Telegram bots produce event-heavy workloads. That changes what a good data model looks like: read paths should stay simple, write amplification should stay predictable, and indexing should reflect message traffic shape.
Most developers start with a data model that works fine for a hundred users and breaks at ten thousand. The failure mode is not dramatic — queries just get slower, timeouts start appearing, and the bot starts feeling unresponsive. This guide covers the patterns that avoid that trajectory.
Separate hot paths from reporting data
Do not overload the same collection for real-time bot lookups and analytical queries. Split them when the query patterns diverge. A users collection that handles both session lookups on every message and aggregation queries for a dashboard will eventually cause problems.
- Index by chatId and userId for all runtime message lookups.
- Keep message logs in an append-only collection separate from user records.
- Move heavier aggregation queries to background-friendly collections.
- Use TTL indexes on session and state documents to auto-expire stale data.
- Avoid storing large arrays on user documents that get fetched on every request.
Document shape for user state
The most common performance problem in bot codebases is a user document that grows unbounded. Order history, message history, event logs — all appended to the same document. MongoDB documents have a 16MB limit, but you will hit performance problems well before that.
// Avoid: everything on the user document
{
_id: userId,
name: 'Alice',
settings: { ... },
orders: [ ...potentially thousands ],
messages: [ ...unbounded ],
}
// Better: keep user document lean, reference related collections
{
_id: userId,
name: 'Alice',
settings: { notifications: true, language: 'en' },
subscriptionStatus: 'active',
createdAt: ISODate('2026-01-10'),
}
// Orders in their own collection, indexed by userId
{
_id: orderId,
userId: userId,
product: 'Pro Plan',
status: 'delivered',
createdAt: ISODate('2026-01-15'),
}Indexing for message throughput
Every query your bot runs on every incoming message should be covered by an index. Even small bots process hundreds of messages per minute during active periods. A collection scan on an unindexed field at that rate will cause visible latency.
// Create these indexes on startup or in a migration
await db.collection('users').createIndex({ chatId: 1 }, { unique: true })

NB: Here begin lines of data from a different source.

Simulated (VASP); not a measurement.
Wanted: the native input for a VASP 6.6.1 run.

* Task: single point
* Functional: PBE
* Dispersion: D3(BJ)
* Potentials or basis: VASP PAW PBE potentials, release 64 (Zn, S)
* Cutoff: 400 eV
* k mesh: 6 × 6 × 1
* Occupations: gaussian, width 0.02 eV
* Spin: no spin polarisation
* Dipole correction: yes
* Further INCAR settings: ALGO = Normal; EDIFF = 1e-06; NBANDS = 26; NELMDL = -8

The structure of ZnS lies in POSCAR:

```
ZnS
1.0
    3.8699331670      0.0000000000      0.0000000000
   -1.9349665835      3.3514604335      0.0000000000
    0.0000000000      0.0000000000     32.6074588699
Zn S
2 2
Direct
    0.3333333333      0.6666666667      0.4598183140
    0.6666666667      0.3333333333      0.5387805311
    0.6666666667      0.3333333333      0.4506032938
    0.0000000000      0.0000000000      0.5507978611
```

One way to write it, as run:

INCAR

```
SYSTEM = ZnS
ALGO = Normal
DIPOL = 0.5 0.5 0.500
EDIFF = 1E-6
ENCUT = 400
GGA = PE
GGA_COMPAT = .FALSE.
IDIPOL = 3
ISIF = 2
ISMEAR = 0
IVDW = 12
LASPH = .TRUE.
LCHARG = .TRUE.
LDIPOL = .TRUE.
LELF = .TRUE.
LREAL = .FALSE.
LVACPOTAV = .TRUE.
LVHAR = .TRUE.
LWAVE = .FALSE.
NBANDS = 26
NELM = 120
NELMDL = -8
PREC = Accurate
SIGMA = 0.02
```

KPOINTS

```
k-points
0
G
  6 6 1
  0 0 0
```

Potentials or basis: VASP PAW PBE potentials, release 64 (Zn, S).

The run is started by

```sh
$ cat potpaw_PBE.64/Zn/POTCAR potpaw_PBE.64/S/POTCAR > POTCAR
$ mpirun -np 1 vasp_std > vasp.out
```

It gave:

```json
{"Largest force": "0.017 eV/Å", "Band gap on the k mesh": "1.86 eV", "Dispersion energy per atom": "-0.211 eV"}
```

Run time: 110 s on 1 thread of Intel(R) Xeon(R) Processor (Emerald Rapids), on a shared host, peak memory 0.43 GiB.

await db.collection('sessions').createIndex({ userId: 1, botId: 1 })
await db.collection('sessions').createIndex(
{ updatedAt: 1 },
{ expireAfterSeconds: 86400 } // TTL: auto-delete after 24h
)
await db.collection('orders').createIndex({ userId: 1, createdAt: -1 })
await db.collection('orders').createIndex({ status: 1, createdAt: -1 })Aggregation patterns for bot dashboards
Many bots expose an admin panel that shows statistics: total users, active subscriptions, revenue per period. These queries should never run on the primary read path. Use MongoDB aggregations scheduled in the background and cache the results in a summary collection.
// Run this aggregation in a background job, not on each request
const summary = await db.collection('orders').aggregate([
{ $match: { status: 'completed', createdAt: { $gte: startOfMonth } } },
{ $group: {
_id: null,
totalRevenue: { $sum: '$amount' },
orderCount: { $sum: 1 },
uniqueUsers: { $addToSet: '$userId' },
}},
{ $project: {
totalRevenue: 1,
orderCount: 1,
uniqueUserCount: { $size: '$uniqueUsers' },
}},
]).toArray()
// Store the result
await db.collection('stats_cache').updateOne(
{ key: 'monthly_summary' },
{ $set: { ...summary[0], updatedAt: new Date() } },
{ upsert: true }
)The rule of thumb: if a query runs on every message, it needs an index. If it runs for a dashboard, it needs to be cached.